Two of my favorite corporate law scholars are jousting over insider trading. I like them both too much to try to referee, but both articles are well worth reading:
Verstein, Andrew, Mixed Motives Insider Trading (March 21, 2020). Iowa Law Review, Vol. 106, 2020, UCLA School of Law, Law-Econ Research Paper No. 20-05, Available at SSRN: https://ssrn.com/abstract=3558540 or http://dx.doi.org/10.2139/ssrn.3558540
If you trade securities on the basis of careful research, then you are a brilliant and shrewd investor. If you trade on the basis of a hot tip from your brother-in-law, an investment banker, then you are a criminal. What if you trade for both reasons?
There is no single answer, thanks to a three-way circuit split. Some courts would forgive you according to your lawful trading motives, some would convict you in keeping with your bad motives, and some would hand the issue to the jury. Sometimes called the “awareness/use” debate or the “possession/use” debate, the proper treatment of mixed motive traders has occupied dozens of law review articles over the last thirty years.
This Article demonstrates that courts and scholars have so far followed the wrong reasons to the wrong answers. Instead, this Article takes trader motives seriously, drawing on insights and solutions from the broader jurisprudence of mixed motive. This analysis generates a new legal test and demonstrates the test’s superiority.

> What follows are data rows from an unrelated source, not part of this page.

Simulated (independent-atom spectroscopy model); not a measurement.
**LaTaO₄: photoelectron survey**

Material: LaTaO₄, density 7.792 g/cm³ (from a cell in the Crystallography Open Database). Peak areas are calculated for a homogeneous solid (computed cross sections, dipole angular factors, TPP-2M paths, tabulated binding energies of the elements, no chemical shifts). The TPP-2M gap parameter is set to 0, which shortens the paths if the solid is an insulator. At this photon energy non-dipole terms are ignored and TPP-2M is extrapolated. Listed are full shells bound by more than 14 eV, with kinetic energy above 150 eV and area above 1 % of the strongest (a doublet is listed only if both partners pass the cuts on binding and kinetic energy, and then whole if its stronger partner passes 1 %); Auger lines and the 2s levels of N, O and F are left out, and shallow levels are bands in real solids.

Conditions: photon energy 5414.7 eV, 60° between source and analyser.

Miller, Robert T., Market Practices and the Awareness/Use Problem in Insider Trading Law: A Response to Professor Verstein’s Mixed Motives Insider Trading (November 15, 2022). Iowa Law Review, Vol. 107, No. 162, 2022, U Iowa Legal Studies Research Paper No. 2022-41, Available at SSRN: https://ssrn.com/abstract=4277164
Professor Verstein suggests that we approach the awareness/use problem in insider-trading law by analyzing the mixed-motives of insider traders, and he argues that insider trading should be illegal only when the trader’s primary reason for trading involves proscribed material non-public information (MNPI). To reach this conclusion, he assumes what he calls the “Equal Profits Principle,” which holds that two traders alike in all respects except for their knowledge of MNPI should enjoy the same expected profits from trading. This Response argues that the Equal Profits Principle can be analyzed into the “No Greater Profits Principle” (traders with MNPI should not make more than other traders) and the “No Lesser Profits Principle” (traders with MNPI should not make less than other traders), and that while the No Greater Profits Principle is intuitively plausible, the No Lesser Profits Principle is not. In particular, both classical insiders and potential misappropriators are in contractual relationships with the sources of their MNPI, and the standard market practice is for such persons to agree with the source, in exchange for compensation, to refrain from trading while in possession of MNPI (not merely to refrain from using MNPI to trade). In fact, public companies and other firms regularly in possession of large amounts of MNPI typically adopt insider trading policies that not only prohibit their employees from trading when in possession of MNPI, but also go considerably further, imposing blackout periods (when all trading is prohibited) and pre-clearance rules (which require certain senior employees to pre-clear all their trades with a compliance officer, regardless of whether they are in possession of MNPI). Such policies are efficient in the sense that they produce benefits in excess of their costs, and since they are manifestly incompatible with the Equal Profits Principle (because they violate the No Lesser Profits Principle), that principle is inefficient and very likely untenable. A better way to deal with the awareness/use problem is to follow the market consensus, which strongly favors the awareness rule.
Although not taking sides, as a point of personal privilege, I must note that only Professor Verstein cites the work of yours truly. Tsk.